FIG. 1 is a schematic configuration diagram of a gas turbine to which a welded assembly (turbine rotor) according to an embodiment of the present invention is applied. FIG. 2 is a partial cross-sectional view of the welded assembly (turbine rotor) according to Embodiment 1 of the present invention. FIG. 3 is a partial cross-sectional view showing welding of the welded assembly (turbine rotor) according to Embodiment 1 of the present invention. FIG. 4 is a partial cross-sectional view of a welded assembly (turbine rotor) according to Embodiment 2 of the present invention. FIG. 5 is an end view of the first member of the welded assembly (turbine rotor) according to Embodiment 2 of the present invention. FIG. 6 is an end view of another first member of the welded assembly (turbine rotor) according to Embodiment 2 of the present invention. FIG. 7 is a side view of a part of a welded assembly (turbine rotor) according to Embodiment 3 of the present invention. FIG. 8 is an end view of the first member of the welded assembly (turbine rotor) according to the third embodiment of the present invention. FIG. 9 is an end view of another first member of the welded assembly (turbine rotor) according to Embodiment 3 of the present invention.

  Embodiments according to the present invention will be described below in detail with reference to the drawings. Note that the present invention is not limited to the embodiments. In addition, constituent elements in the following embodiments include those that can be easily replaced by those skilled in the art or those that are substantially the same.

  FIG. 1 is a schematic configuration diagram of a gas turbine according to the present embodiment. As shown in FIG. 1, the gas turbine includes a compressor 111, a combustor 112, a turbine 113, and an exhaust chamber 114, and a generator (not shown) is connected to the turbine 113. The compressor 111 has an air intake 115 for taking in air, and a plurality of stationary blades 117 and moving blades 118 are alternately arranged in the compressor casing 116. The combustor 112 is combustible by supplying fuel to the compressed air compressed by the compressor 111 and igniting it with a burner. In the turbine 113, a plurality of stationary blades 121 and moving blades 122 are alternately arranged in a turbine casing 120. The exhaust chamber 114 has an exhaust diffuser 123 that is continuous with the turbine 113. Further, a rotor (turbine rotor) 124 is positioned so as to pass through the center of the compressor 111, the combustor 112, the turbine 113, and the exhaust chamber 114, and the end on the compressor 111 side is freely rotatable by the bearing portion 125. On the other hand, an end portion on the exhaust chamber 114 side is rotatably supported by a bearing portion 126. A plurality of disk plates are fixed to the turbine rotor 124, the rotor blades 118 and 122 are connected to each other, and a drive shaft of a generator (not shown) is connected to an end portion on the exhaust chamber 114 side. In FIG. 1, a symbol S indicated by a one-dot chain line is a central axis of the turbine rotor 124.

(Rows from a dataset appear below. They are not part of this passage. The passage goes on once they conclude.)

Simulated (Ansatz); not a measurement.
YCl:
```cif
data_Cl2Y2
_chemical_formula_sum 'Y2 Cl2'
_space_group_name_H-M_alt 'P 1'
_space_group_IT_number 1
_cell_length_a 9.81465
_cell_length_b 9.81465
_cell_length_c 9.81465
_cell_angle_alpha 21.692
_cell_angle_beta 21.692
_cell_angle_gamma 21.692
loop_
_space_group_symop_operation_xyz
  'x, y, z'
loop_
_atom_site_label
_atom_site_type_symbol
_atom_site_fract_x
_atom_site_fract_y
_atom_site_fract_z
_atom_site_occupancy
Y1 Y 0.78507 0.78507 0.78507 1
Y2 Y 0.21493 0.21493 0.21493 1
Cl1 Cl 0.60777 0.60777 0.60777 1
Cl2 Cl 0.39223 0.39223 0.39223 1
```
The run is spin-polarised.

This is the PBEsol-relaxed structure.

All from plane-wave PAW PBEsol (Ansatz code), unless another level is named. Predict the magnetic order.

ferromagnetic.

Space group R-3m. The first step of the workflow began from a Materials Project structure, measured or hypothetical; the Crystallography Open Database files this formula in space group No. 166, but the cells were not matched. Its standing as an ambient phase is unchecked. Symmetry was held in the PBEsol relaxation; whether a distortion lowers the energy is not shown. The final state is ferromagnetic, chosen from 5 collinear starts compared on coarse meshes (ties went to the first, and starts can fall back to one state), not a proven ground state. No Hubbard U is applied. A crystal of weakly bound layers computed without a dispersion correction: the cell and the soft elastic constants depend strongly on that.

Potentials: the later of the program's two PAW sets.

  Therefore, the air taken in from the air intake 115 of the compressor 111 passes through the plurality of stationary blades 121 and the moving blades 122 and is compressed into high-temperature and high-pressure compressed air. Combustion occurs when a predetermined fuel is supplied to the compressed air. The high-temperature and high-pressure combustion gas that is the working fluid generated by the combustor 112 passes through the plurality of stationary blades 121 and the moving blades 122 constituting the turbine 113 to drive and rotate the turbine rotor 124. While the generator connected to the turbine rotor 124 is driven, the exhaust gas is converted into a static pressure by the exhaust diffuser 123 in the exhaust chamber 114 and then released to the atmosphere.

[Embodiment 1]
FIG. 2 is a partial cross-sectional view of the welded assembly (turbine rotor) according to Embodiment 1, and FIG. 3 is a partial cross-sectional view showing welding of the welded assembly (turbine rotor).

  The welded assembly as the turbine rotor 124 of the gas turbine described above is formed by dividing the first member 11 and the second member 12 as shown in FIGS. 2 and 3. The surface 11a and the joint surface 12a of the second member 12 are brought into contact with each other, and the joint surfaces 11a and 12a are joined by welding. This melted part is referred to as a melting part 13. The welded joint is formed with a hollow portion 14 in a state where the joint surface 11a of the first member 11 and the joint surface 12a of the second member 12 are joined. When the welded joint body is the turbine rotor 124, the joint surfaces 11a and 12a are formed in the same annular shape because the turbine rotor 124 is formed in a cylindrical shape.

  In this welded assembly, a projecting piece 15 is provided on the first member 11 or the second member 12. In the present embodiment, as shown in FIGS. 2 and 3, an example in which the projecting piece 15 is provided on the first member 11 is shown. The protruding piece 15 is provided so as to protrude from the inner wall surface 11 b on the hollow portion 14 side of the first member 11. The projecting piece 15 covers the inner side of the melting portion 13 while being spaced apart from the inner edges (inner wall surfaces 11b, 12b) of the respective joint surfaces 11a, 12a with the joint surfaces 11a, 12a being in contact with each other. The tip 15a is formed to extend in the axial direction along the central axis S. The tip 15a of the projecting piece 15 extends from the position of the butted joint surfaces 11a and 12a to the position of the distance B in the axial direction when covering the melting portion 13. Further, the projecting piece 15 is formed such that a base end 15 b protruding from the inner wall surface 11 b of the first member 11 is continuously formed with respect to the inner wall surface 11 b of the first member 11 via a curved surface 15 c. The position where the curved surface 15c continues to the inner wall surface 11b is a position of a distance C in the axial direction from the position of each of the joined surfaces 11a and 12a. Further, the projecting piece 15 is formed with a thickness D in the radial direction orthogonal to the central axis S. And the protrusion 15 is continuously formed over the inner periphery of each joined surface 11a, 12a.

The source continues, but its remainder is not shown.